The company that won the Montgomery County cable television franchise has a number of shows in mind that would be aimed at women--programs with titles such as "The Soaps," the "Super Shopper Show" and "You're Beautiful."
Company officials said they think these are the kinds of programs most women want. But the Montgomery County chapter of the National Organization for Women has other ideas. President Marie McGlone said cable should deal with more pertinent issues, and she cited Phil Donahue's show on CBS as an example.
Although the cable company, Tribune-United of Montgomery County, has not issued its final plans for women's programming, it has revealed the ideas with which it is working.
In an exchange of letters with NOW, Tribune-United offered these tentative titles: "The Soaps," a daily review of the daytime soap operas; "You're Beautiful," featuring information on makeup, hair styles and other grooming; "The Super Shopper Show," offering help to bargain hunters; "Telephone Rouge," "In the Know," "You Magazine," "Alive and Well," and a variety of shows about beauty, health and women in careers.

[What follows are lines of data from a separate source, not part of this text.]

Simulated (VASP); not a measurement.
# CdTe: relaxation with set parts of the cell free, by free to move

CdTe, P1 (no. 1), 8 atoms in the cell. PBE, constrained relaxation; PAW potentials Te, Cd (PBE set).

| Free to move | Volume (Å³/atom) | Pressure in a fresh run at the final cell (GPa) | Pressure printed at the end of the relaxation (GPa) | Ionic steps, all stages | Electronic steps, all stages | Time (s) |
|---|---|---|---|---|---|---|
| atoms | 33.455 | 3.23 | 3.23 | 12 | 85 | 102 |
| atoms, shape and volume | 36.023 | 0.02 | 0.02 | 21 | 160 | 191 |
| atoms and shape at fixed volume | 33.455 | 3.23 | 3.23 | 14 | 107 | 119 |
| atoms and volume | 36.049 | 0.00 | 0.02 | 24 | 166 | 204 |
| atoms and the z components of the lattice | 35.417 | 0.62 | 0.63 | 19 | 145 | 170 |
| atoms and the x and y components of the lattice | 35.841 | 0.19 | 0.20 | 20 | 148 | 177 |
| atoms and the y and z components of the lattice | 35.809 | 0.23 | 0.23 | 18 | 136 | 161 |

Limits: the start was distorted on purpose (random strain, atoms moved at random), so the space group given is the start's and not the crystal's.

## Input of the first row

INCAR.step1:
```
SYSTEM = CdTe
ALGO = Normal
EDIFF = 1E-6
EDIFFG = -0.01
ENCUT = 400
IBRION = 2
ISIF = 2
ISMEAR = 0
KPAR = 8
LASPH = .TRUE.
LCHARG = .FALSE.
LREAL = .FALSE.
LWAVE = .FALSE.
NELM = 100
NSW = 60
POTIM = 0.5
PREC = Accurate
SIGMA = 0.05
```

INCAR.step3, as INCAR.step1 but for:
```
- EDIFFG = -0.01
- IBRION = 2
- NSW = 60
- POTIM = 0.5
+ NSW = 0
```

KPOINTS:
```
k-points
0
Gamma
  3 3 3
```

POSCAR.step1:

McGlone said viewers can see such programs on commercial television and she hopes for something better on cable for women in Montgomery County.
"We're tired of the status quo," she said. "What are they going to do that's different?"
McGlone is pushing for programs that deal with "the changing roles of women and men." She said that NOW thinks good women's programming "fights sex stereotypes and raises issues pertaining to the broad spectrum of women's lives today."
Tribune-United, she said, has been reluctant to commit itself to programs that meet those requirements.
Sylvia Brown, chairman of the Montgomery County Women's Coalition, said cable television should put more emphasis than commercial networks on such subjects as the Equal Rights Amendment and career advancement for women.
But, she said, "It's a tough problem. Different women have different ideas . . . . You're never going to come up with what everybody believes is a women's program."
McGlone said her correspondence with Tribune-United Vice President Michael J. Pohl has not been satisfactory. "He Pohl simply will not hear what we're saying," she said. ". . . It smacks of the same old story: 'You women don't know what you want.' "
Said Pohl: "I don't understand their reaction. It's not in my best interest to give them a narrow selection. If there's something for everybody, then we have a better chance of getting subscribers."
In December, Pohl wrote McGlone a six-page letter saying Tribune-United plans to air at least 140 hours of women's programs each week. He also said his company had talked with women's groups and that there "appeared to be no consensus as to what constitutes 'women's programming.' " But he held out a carrot: he said Tribune-United would be willing to broadcast a national women's channel, if one is produced, and he promised Montgomery County women access on one of Tribune-United's public channels.
David L. Scull, president of the Montgomery County Council, said the council will consider ideas proposed by women's groups and minority organizations and some may be included in the formal contract with Tribune-United, which the council is working on now.
Pohl said it will be at least 18 months after the contract is signed before any homes in Montgomery begin getting cable programming. He said Tribune-United hopes to sign up 217,000 homes in the first four years of the contract.
County Executive Charles W. Gilchrist awarded the franchise to Tribune-United, a New Jersey firm, last October.